Whether it is in computer vision, natural language processing or image generation, deep neural networks yield the state of the art. However, their cost in term of computational power, memory or energy consumption can be prohibitive, making some of them downright unaffordable for most limited hardware. Yet, many domains would benefit from neural networks, hence the need to reduce their cost while maintaining their performance.
That is the whole point of neural networks compression. This field counts multiple families of methods, such as quantization , factorization , distillation  or, and this will be the focus of this post, pruning.
Neural network pruning is a method that revolves around the intuitive idea of removing superfluous parts of a network that performs well but costs a lot of resources. Indeed, even though large neural networks have proven countless times how well they could learn, it turns out that not all of their parts are still useful after the training process is over. The idea is to eliminate these parts without impacting the network’s performance.
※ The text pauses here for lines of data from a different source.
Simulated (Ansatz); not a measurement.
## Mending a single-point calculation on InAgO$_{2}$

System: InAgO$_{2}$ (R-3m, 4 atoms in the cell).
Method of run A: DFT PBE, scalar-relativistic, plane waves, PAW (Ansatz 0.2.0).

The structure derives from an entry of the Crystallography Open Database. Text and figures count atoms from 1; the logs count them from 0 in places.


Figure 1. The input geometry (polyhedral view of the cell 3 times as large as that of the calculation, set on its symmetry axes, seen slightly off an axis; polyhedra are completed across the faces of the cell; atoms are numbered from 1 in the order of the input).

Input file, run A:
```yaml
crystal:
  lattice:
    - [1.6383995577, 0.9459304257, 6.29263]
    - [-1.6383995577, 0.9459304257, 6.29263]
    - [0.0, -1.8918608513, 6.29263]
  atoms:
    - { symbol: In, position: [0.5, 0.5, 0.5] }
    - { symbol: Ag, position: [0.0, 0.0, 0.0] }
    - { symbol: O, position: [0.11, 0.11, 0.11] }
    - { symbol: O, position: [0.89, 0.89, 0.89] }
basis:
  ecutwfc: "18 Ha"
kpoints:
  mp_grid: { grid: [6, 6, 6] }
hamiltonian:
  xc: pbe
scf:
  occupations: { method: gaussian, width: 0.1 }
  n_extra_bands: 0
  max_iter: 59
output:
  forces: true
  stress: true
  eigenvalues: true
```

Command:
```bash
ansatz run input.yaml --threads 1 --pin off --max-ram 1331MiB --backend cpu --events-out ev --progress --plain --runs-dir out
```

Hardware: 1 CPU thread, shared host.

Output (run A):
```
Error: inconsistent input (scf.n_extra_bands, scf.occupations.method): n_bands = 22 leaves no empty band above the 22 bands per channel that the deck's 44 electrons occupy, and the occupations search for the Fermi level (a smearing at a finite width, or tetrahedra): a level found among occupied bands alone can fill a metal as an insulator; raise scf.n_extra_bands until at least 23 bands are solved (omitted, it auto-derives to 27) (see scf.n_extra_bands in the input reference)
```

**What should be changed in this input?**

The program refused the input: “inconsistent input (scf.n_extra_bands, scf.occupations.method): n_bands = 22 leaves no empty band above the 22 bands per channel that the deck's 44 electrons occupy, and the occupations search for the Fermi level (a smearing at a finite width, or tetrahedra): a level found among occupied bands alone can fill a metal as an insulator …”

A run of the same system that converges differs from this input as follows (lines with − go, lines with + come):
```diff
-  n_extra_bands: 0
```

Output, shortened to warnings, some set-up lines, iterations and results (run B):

Unfortunately, the dozens, if not hundreds, of papers published each year are revealing the hidden complexity of a supposedly straight-forward idea. Indeed, a quick overview of the literature yields countless ways of identifying said useless parts or removing them before, during or after training; it even turns out that not all kinds of pruning actually allow for accelerating neural networks, which is supposed to be the whole point.
The goal of this post is to provide a solid foundation to tackle the intimidatingly wild literature around neural network pruning. We will review successively three questions that seem to be at the core of the whole domain: “What kind of part should I prune?”, “How to tell which parts can be pruned?” and “How to prune parts without harming the network?”. To sum it up, we will detail pruning structures, pruning criteria and pruning methods.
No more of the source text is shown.